Afghanistan taking back madrassas: education minister

Kabul, Afghanistan - Afghanistan's government is setting up its own madrassas, or religious schools, to counter the Taliban's use of education as a "weapon of terrorism," Education Minister Mohammad Hanif Atmar says.

The first will be established in two months, with one eventually to open in each of Afghanistan's 34 provinces, the minister said in an interview with AFP.

"The enemies of democracy in this country, the enemies of stability in this part of the world, are actually using education as a weapon of terrorism. They have established for some time now across the border hate madrassas," he said.

Afghans from poor backgrounds who are enrolled into these free boarding schools are ripe for recruitment into the Taliban insurgency.

"They teach them hate and they teach them the kind of things that have no consistency with our religion.

"And as a result they get suicide bombers recruited from these madrassas and they get Taliban fighters from these madrassas," said the 39-year-old minister, one of the youngest in President Hamid Karzai's cabinet.

The fundamentalist Taliban were students at madrassas in Pakistan before the government there helped them to seize power in Afghanistan in 1996. They were ousted in a US-led invasion in late 2001.

Atmar said it was now the government's "ethical responsibility" to offer a tolerant and modern Islamic education, as many parents wanted religious schooling for their children.

The planned schools, which Atmar said should initially accommodate up to 50,000 children, are to offer 40 percent religious education, 40 percent general education and 20 percent computer science and foreign languages.

The curriculum would produce graduates who are more employable than those from traditional madrassas whose students could become teachers in religious schools, mullahs or even "join the Taliban ranks," Atmar said.

The schools would be supervised by the ministry and community boards to ensure that teachers did not deviate from teaching a moderate version of Islam, he said.

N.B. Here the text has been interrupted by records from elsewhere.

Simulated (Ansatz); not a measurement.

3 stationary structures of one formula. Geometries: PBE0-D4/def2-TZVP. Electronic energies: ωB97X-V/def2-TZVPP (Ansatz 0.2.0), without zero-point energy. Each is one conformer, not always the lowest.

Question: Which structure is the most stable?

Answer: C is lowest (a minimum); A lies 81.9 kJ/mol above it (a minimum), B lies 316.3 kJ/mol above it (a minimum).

The minister wants to recruit the best educators for the madrassas but faces a severe shortage of qualified teachers, with a poorly skilled labour force one of the many legacies of 25 years of war.

Around 80 percent of the existing teaching force of about 143,000 is not qualified, he said.

"We have to work on two fronts: one, to train a new generation of teachers with a special focus on female teachers and second to provide in-service training to our existing teachers," he said.

A priority is to boost the attendance of girl pupils with their numbers still far lower than for boys five years after the expulsion of the Taliban regime that did not allow girls to go to school.

"At the moment for every two boys, I have one girl in primary school. But in secondary, for every five to six boys I have one girl," Atmar said. "That ratio must change."

The minister conceded Taliban attacks, such as burning schools, had undermined his ministry's efforts in "small pockets in the country," primarily in the south where the insurgency is the most active.

A total of 44 teachers had been killed in such attacks in 12 months, he said, with most of the killings in the south.

"Six months ago, there was every day two to three incidents happening to our schools, teachers and students. These days it is only two to three incidents a week."

He attributed the fall in part to the establishment of local councils to protect schools and education, both through providing security and increasing public awareness.

And in a country where most people are illiterate -- the statistic rising to 90 percent of rural women, according to the United Nations -- the importance of education takes on particular significance.

"Democracy will never be fully operationalised if people are not able to read and write and if the human capital is not there," Atmar said.